Politicians in Berlin celebrated a breakthrough on European economic policies and the fiscal pact on Thursday, only for the Constitutional Court and then President Joachim Gauck to throw a spanner in the works.
President Joachim Gauck announced on Thursday that he would not ratify the EU's second-generation rescue fund, known as the European Stability Mechanism (ESM), until legal challenges to the fund had been cleared. The German Constitutional Court had asked earlier in the day that the president grant the Karslruhe judges time to examine a probable legal challenge from the Left party.
A spokesman for Gauck said that "the German president intends to acquiesce to this request," saying it was in the traditional spirit of cooperation between the main German political entities and out of respect to the Constitutional Court in Karlsruhe.
This decision means that the ESM and the fiscal pact will probably not be able to come into force across the entire bloc on July 1 as previously planned.
German politicians had been racing to make the deadline anyway, with a breakthrough compromise announced on Thursday between the ruling coalition and opposition parties. Both German houses of parliament, the Bundestag and the Bundesrat, are scheduled to vote on the deals on June 29.
Chancellor Merkel's spokesman Steffen Seibert rubbished suggestions that Merkel had pressed Gauck to pass the measures, telling reporters on Thursday that the chancellor "never even spoke with German President Joachim Gauck about the timing of the ratification of the ESM and the fiscal pact."
Parliamentary deal reached, before separate setback
Hours before Gauck's announcement, politicians announced that they had come up with a deal to guarantee the required two-thirds majority on the ESM and the fiscal pact. The need for a two-thirds majority meant the ruling coalition would not have been able to push the measures through without broader support.

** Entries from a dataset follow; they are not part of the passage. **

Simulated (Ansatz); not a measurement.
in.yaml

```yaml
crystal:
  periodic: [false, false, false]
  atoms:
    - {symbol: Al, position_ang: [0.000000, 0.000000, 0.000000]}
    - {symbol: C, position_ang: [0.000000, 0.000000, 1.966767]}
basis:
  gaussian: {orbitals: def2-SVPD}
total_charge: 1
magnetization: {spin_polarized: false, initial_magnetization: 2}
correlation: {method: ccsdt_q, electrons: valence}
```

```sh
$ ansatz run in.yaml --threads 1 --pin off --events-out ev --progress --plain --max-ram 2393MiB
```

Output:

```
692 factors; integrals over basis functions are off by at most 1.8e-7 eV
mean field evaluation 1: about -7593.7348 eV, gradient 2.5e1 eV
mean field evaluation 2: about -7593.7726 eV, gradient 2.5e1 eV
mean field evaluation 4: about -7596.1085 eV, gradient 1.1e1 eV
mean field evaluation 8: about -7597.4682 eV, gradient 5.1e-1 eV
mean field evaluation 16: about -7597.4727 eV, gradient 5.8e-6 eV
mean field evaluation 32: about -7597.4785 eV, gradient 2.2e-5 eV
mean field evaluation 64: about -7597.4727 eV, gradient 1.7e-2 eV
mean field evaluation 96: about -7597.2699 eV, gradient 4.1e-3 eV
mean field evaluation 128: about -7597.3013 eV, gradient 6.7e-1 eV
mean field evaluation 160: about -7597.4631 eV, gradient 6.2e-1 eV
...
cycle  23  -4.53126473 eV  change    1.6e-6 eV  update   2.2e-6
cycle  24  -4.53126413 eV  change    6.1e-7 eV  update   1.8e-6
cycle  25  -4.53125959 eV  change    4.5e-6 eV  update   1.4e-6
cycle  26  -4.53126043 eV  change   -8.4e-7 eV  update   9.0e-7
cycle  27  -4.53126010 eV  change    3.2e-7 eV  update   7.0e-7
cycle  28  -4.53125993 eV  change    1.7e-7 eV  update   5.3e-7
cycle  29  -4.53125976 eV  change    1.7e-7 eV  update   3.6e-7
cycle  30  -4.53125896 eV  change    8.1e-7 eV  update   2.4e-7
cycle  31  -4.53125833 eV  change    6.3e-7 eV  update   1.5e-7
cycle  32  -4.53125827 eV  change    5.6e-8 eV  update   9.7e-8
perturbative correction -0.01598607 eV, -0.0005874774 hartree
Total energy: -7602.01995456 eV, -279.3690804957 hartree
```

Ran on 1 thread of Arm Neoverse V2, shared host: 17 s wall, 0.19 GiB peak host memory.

Parallel projects designed to boost growth and create jobs, along with a push for a Europe-wide transaction tax were said to be the opposition's main requirements in return for a promise to support the two European measures.
The fiscal pact is a deal signed by every EU member except the Czech Republic and the UK. Under the terms, governments agree to keep their annual budgets within pre-existing borrowing limits, or face intervention or sanction from Brussels.
The ESM is the EU's second rescue fund, often called a "bailout" fund, that is a combination of hard currency and credit guarantees from EU member states that is set aside for future emergency loans packages like those granted to Greece, Ireland, Portugal and to Spanish banks. The fund, with a theoretical lending capacity of at least 500 billion euros, replaces the existing European Financial Stability Facility (EFSF); it is supposed to have greater flexibility to act than the EFSF.